That makes sense, looks like I confused rust book's usage of if let to match patterns and ended up using it with constants

1 Like

I now have my first working as intended rust function! Thanks to everyone who helped out :smile:

// parser.rs
use roxmltree::Document;

#[derive(Debug, Clone, Hash, Default, PartialEq, Eq)]
pub struct Meta {
    pub title: Option<String>,
    pub passwords: Vec<String>,
    pub tags: Vec<String>,
    pub category: Option<String>,
}

pub(crate) fn parse_metadata(doc: &Document) -> Meta {
    let mut title: Option<String> = None;
    let mut passwords: Vec<String> = Vec::new();
    let mut tags: Vec<String> = Vec::new();
    let mut category: Option<String> = None;

    for meta in doc.descendants().filter(|n| n.has_tag_name("meta")) {
        if Some("title") == meta.attribute("type").map(str::to_lowercase).as_deref() {
            // In case there's more than one, we save the first one
            // and ignore any subsequent ones
            if title.is_none() {
                title = meta.text().map(String::from);
            }
        }
        if Some("category") == meta.attribute("type").map(str::to_lowercase).as_deref() {
            // In case there's more than one, we save the first one
            // and ignore any subsequent ones
            if category.is_none() {
                category = meta.text().map(String::from);
            }
        }
        if Some("password") == meta.attribute("type").map(str::to_lowercase).as_deref() {
            // Remove duplicates while presering the order in which they appear
            if let Some(text) = meta.text() {
                if !passwords.contains(&text.to_string()) {
                    passwords.push(text.to_string());
                }
            }
        }
        if Some("tag") == meta.attribute("type").map(str::to_lowercase).as_deref() {
            // Remove duplicates while presering the order in which they appear
            if let Some(text) = meta.text() {
                if !tags.contains(&text.to_string()) {
                    tags.push(text.to_string());
                }
            }
        }
    }

    return Meta {
        title,
        passwords,
        tags,
        category,
    };
}
// utils.rs
use std::path::Path;
use regex::Regex;
use std::sync::LazyLock;

static XML_HEADING_RE: LazyLock<Regex> = LazyLock::new(|| Regex::new(r"(?i)<\?xml\s+version.*\?>").unwrap());
static XML_DOCTYPE_RE: LazyLock<Regex> = LazyLock::new(|| Regex::new(r"(?i)<!DOCTYPE.*>").unwrap());

pub(crate) fn read_xml_file<P: AsRef<Path>>(file: P) -> Result<String, std::io::Error> {
    let file = file.as_ref();
    match std::fs::read_to_string(&file) {
        Ok(content) => {
            // roxmltree doesn't like heading and doctype so we remove it
            let content = XML_HEADING_RE.replace(&content, "");
            let content = XML_DOCTYPE_RE.replace(&content, "");
            return Ok(content.trim().to_string());
        },
        Err(e) => return Err(e),
    };
}
// main.rs
mod utils;
mod parser;

use roxmltree::Document;
use utils::read_xml_file;
use parser::parse_metadata;



fn main() -> Result<(), Box<dyn std::error::Error>> {
    let xml_content = read_xml_file("tests/spec_example.xml")?;
    let doc = Document::parse(&xml_content)?;
    let parsed = parse_metadata(&doc);
    println!("{:?}", parsed );
    Ok(())
}

Here's my current code if anyone wants to chime in with feedback on things that may not be idiomatic rust or could be done better. I'm excited and will move on to parsing the rest of the xml document after this :smile:

There's a repeating structure here that you can exploit to make the code - at least to my eye - a bit easier to read, as well. The structure is this one:

Some(CONSTANT) == meta.attribute("type").map(str::to_lowercase).as_deref()
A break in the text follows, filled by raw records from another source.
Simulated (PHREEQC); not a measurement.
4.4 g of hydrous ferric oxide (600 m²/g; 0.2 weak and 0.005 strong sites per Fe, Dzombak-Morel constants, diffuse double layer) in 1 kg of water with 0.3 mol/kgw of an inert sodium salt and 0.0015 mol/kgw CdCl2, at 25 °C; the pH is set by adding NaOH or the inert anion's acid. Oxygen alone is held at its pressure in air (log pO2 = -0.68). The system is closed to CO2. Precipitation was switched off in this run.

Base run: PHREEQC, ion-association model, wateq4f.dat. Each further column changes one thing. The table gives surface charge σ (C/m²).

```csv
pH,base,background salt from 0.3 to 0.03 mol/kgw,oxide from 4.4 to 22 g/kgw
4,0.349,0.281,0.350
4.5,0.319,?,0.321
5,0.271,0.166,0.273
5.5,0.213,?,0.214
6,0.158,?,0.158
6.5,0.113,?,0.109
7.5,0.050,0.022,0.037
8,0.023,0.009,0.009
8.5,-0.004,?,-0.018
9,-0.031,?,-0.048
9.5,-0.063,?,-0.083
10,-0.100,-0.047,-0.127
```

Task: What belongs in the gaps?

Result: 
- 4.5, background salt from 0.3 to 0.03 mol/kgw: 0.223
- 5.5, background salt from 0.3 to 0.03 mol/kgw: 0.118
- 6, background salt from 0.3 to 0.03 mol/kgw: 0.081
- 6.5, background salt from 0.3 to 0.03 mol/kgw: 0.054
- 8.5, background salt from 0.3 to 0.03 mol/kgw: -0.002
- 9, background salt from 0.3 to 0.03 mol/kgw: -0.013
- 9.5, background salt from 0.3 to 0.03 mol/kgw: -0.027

First, the expression on the right can be factored out into a variable, so that the to_lowercase calculation and the associated allocation aren't done repeatedly and unnecessarily.

Second, those branches are all mutually exclusive, because if meta.attribute("type").map(str::to_lowercase).as_deref() is equal to Some("tag"), then it cannot be equal to any of the other constants checked (and the same holds for each of the other constants).

Those two observations mean that, in spite of my comments against matching against constant patterns above, using match against some constants may produce more readable code.

What I'm thinking is this:

if let Some(type) = meta.attribute("type").map(str::to_lowercase) {
  match &type {
    "title" => {
      title = title.or(meta.text().copied());
    }
    "category" => {
      category = category.or(meta.text().copied());
    }
    "password" => {
      if let Some(text) = meta.text().copied() {
        if !passwords.contains(&text) {
          passwords.push(text);
        }
      }
    }
    "tag" => {
      if let Some(text) = meta.text().copied() {
        if !tags.contains(&text) {
          tags.push(text);
        }
      }
    }
    _ => { /* ignore any other `type`; you could put other logic here */ },
  }
}

(copied() is an Option method that is exposed when the inner type implements, among other things, ToOwned, and &str implements ToOwned to convert to String.)

I like this structure because it pulls the mechanics of figuring out which type attribute is present up and out of the way, making the code that then does something for each type clearer. It also opens some further opportunities for factoring; with a bit of creativity, the two parallel constructs in the "password" and "tag" branches of this match could be extracted, for example - if it makes sense in context to do so.

There are probably other refactorings possible, both on top of this and instead of this, as you like. A lot of this is purely aesthetic, though the fact that your existing code re-calculates the lowercase form of the type attribute's value repeatedly would bug me operationally, as well.

2 Likes

I get this error when using .copied():

error[E0599]: no method named `copied` found for enum `Option<&str>` in the current scope
  --> src\parser.rs:41:50
   |
41 |                     title = title.or(meta.text().copied());
   |                                                  ^^^^^^ `Option<&str>` is not an iterator
   |
help: call `.into_iter()` first
   |
41 |                     title = title.or(meta.text().into_iter().copied());
   |                                                  ++++++++++++

Replacing it back with .map(String::From) did fix it and the newer structure is much more concise and readable so thank you!

    for meta in nzb.descendants().filter(|n| n.has_tag_name("meta")) {
        if let Some(typ) = meta.attribute("type").map(str::to_lowercase).as_deref() {
            match typ {
                "title" => {
                    title = title.or(meta.text().map(String::from));
                }
                "password" => {
                    if let Some(text) = meta.text().map(String::from) {
                      if !passwords.contains(&text) {
                        passwords.push(text);
                      }
                    }
                  }
                "tag" => {
                    if let Some(text) = meta.text().map(String::from) {
                      if !tags.contains(&text) {
                        tags.push(text);
                      }
                    }
                  }
                "category" => {
                    category = category.or(meta.text().map(String::from));
                }
                _ => {}
            }
        }
    }

I'm thrilled to announce that I've completed my first Rust project! It's now available on crates.io. I would also appreciate any further code reviews now that it's complete.

The experience has been incredibly positive. The Rust book's quality, Rustup's ease of installation, Cargo's project management, the compiler's informative errors, and this community's patience and helpfulness have all been instrumental. I'm definitely looking forward to writing more Rust!